Therefore, the transmitted light L₂ is diffracted to be inclined in a direction perpendicular to the equiphase surface E1 and travels in a direction different from the traveling direction of the incident light L₁. This way, the incident light Ly as left circularly polarized light is converted into the transmitted light L₂ as right circularly polarized light that is inclined with respect to an incidence direction by a certain angle in the arrow A direction.

Meanwhile, as conceptually shown in FIG. 7, in a case where the value of the product of the difference in refractive index of the liquid crystal compound and the thickness of the liquid crystal layer is λ/2 in the liquid crystal layer 36A and incident light L₄ as right circularly polarized light enters the liquid crystal layer 36A, the incident light L₄ is imparted with a phase difference of 180° by passing through the liquid crystal layer 36A and converted into transmitted light L₅ as left circularly polarized light.

In addition, in a case where the incident light L₄ passes through the liquid crystal layer 36A, an absolute phase thereof changes depending on the orientation of the optical axis 38A of each liquid crystal compound 38. In this case, since the orientation of the optical axis 38A changes while rotating along the arrow A direction, the amount of change in the absolute phase of the incident light L₄ varies depending on the orientation of the optical axis 38A. Furthermore, since the liquid crystal alignment pattern formed in the liquid crystal layer 36A is a pattern that is periodic in the arrow A direction, the incident light L₄ passing through the liquid crystal layer 36A is imparted with an absolute phase Q2 that is periodic in the arrow A direction corresponding to the orientation of each optical axis 38A as shown in FIG. 7.
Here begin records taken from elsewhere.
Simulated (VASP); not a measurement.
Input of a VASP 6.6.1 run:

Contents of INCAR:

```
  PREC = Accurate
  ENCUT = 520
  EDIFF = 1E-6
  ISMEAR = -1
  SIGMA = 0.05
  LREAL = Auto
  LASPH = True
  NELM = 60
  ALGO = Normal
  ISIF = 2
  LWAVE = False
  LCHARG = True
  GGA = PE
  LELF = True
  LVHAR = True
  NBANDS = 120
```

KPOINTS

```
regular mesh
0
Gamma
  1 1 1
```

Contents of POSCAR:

Here, since the incident light L₄ is right circularly polarized light, the absolute phase Q2 that is periodic in the arrow A direction corresponding to the orientation of the optical axis 38A is opposite to the incident light Ly as left circularly polarized light. As a result, in the incident light L₄, an equiphase surface E2 that is inclined in the arrow A direction opposite to that of the incident light L₁ is formed.

Therefore, the incident light L₄ is diffracted to be inclined in a direction perpendicular to the equiphase surface E2 and travels in a direction different from the traveling direction of the incident light L₄. This way, the incident light L₄ is converted into the transmitted light L₅ as left circularly polarized light that is inclined with respect to an incidence direction by a certain angle in a direction opposite to the arrow A direction.

In the liquid crystal layer 36A, by changing the single period A of the formed liquid crystal alignment pattern, the diffraction angles of the transmitted light L₂ and the transmitted light L₅ can be adjusted. Specifically, since the shorter the single period A of the liquid crystal alignment pattern, the stronger the interference between the light components passing through the liquid crystal compounds 38 adjacent to each other, the transmitted light L₂ and the transmitted light L₅ can be greatly diffracted.

In addition, in the liquid crystal layer 36A, by reversing the rotation direction of the optical axis 38A of the liquid crystal compound 38 that rotates along the arrow A direction, the diffraction direction of the transmitted light can be reversed.

Furthermore, in the liquid crystal layer 36A, the diffraction direction of the transmitted light is reversed depending on the turning direction of the entering circularly polarized light. That is, in the liquid crystal layer 36A, the transmitted light is diffracted in opposite directions for right circularly polarized light and left circularly polarized light.

Regarding the above points, the same also applies to the liquid crystal layer 36 (liquid crystal lens 18a) having a concentric liquid crystal alignment pattern as described above.

The liquid crystal layer 36 is formed of a liquid crystal composition including a rod-like liquid crystal compound or a disk-like liquid crystal compound, and has a liquid crystal alignment pattern in which an optical axis of the rod-like liquid crystal compound or an optical axis of the disk-like liquid crystal compound is aligned as described above.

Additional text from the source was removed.